The Way I See Things

By JDO

Willughby

Ah - there you are! I've been waiting for you.

Having gone around the invertebrate calendar a few times now, I know that there are species whose arrival punctuates the season in a fairly predictable way, and I find myself looking out for them each year. Hairy-footed Flower Bees are an important one, obviously, because they mark the start of the invertebrate season. Likewise Large Red Damselflies - though this year has been quite weird, Large Red Damsel-wise, with emergences starting at the end of April and dribbling on until today, when I watched a teneral individual flutter up from the patio pond into the tall shrubs behind it. The small early butterflies such as Green Hairstreaks emerge in early May, along with Common Clubtails; Wool Carder bees are a mid-June species; Purple Emperors appear in early July and Migrant Hawkers usually by the middle of that month; and Colletes hederae, the last significant species of the year, emerges at the end of August or the beginning of September.

The Megachile leaf cutter bees are another marker species because they usually show up in early to mid July, at the same moment as the perennial pea bursts into flower. This year they were late though: the pea has been flowering for a fortnight, but I didn't see my first female Megachile until the end of last week. This lovely fresh individual is displaying the two-tone orange and black scopa (or pollen brush) on the underside of her abdomen that marks her out as a Megachile willughbiella. This species is the most commonly found leaf cutter bee across the southern half of Britain, and accounts for most of my garden records, though I have also found M. centuncularis and M. ligniseca in the village.

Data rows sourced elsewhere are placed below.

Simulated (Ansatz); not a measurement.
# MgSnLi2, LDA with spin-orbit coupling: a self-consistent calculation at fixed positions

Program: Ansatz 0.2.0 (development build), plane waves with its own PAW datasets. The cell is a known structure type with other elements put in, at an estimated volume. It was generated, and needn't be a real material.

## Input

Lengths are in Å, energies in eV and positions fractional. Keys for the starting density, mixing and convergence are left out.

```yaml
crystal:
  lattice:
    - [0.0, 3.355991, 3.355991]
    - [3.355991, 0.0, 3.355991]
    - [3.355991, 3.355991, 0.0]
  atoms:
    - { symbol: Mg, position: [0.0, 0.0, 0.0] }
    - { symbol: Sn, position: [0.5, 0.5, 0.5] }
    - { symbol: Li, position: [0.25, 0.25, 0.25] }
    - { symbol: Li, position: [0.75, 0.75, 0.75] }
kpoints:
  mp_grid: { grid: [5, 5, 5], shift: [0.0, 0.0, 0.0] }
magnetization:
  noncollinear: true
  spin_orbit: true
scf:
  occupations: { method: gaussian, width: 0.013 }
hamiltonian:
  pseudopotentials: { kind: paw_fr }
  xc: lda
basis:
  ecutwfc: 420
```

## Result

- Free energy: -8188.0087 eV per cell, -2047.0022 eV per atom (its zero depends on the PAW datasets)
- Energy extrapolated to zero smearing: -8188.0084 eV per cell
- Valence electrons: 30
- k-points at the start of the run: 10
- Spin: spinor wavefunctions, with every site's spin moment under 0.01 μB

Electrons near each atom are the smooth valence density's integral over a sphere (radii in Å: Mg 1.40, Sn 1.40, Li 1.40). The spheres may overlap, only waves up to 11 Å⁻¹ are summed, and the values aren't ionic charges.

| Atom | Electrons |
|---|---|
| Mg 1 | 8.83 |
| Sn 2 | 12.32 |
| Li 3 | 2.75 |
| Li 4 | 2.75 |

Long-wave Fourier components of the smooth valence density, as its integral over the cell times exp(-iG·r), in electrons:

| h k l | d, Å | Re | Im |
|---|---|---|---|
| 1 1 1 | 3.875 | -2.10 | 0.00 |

My second photo tonight is an adult Issus coleoptratus planthopper, which I beat from the ivy on the fence by the conservatory this morning. I said the last time I posted one of the nymphs that I'd be very pleased with myself if I ever managed to turn up an adult - and here we are. British Bugs gives the size as 3-4mm, which I'd say was about right for a nymph, but this adult was much bigger, at maybe 6-7mm in length. After taking a set of record shots, including this one, on the shiny side of a reflector, I gently encouraged the apparently passive planthopper back onto an ivy leaf, in the hope of getting some better photos of it within its environmental context. The massive leap it took when it spotted this escape opportunity shook the ivy, and startled me into dropping the reflector. Sometimes you just have to accept that you've been suckered, and laugh.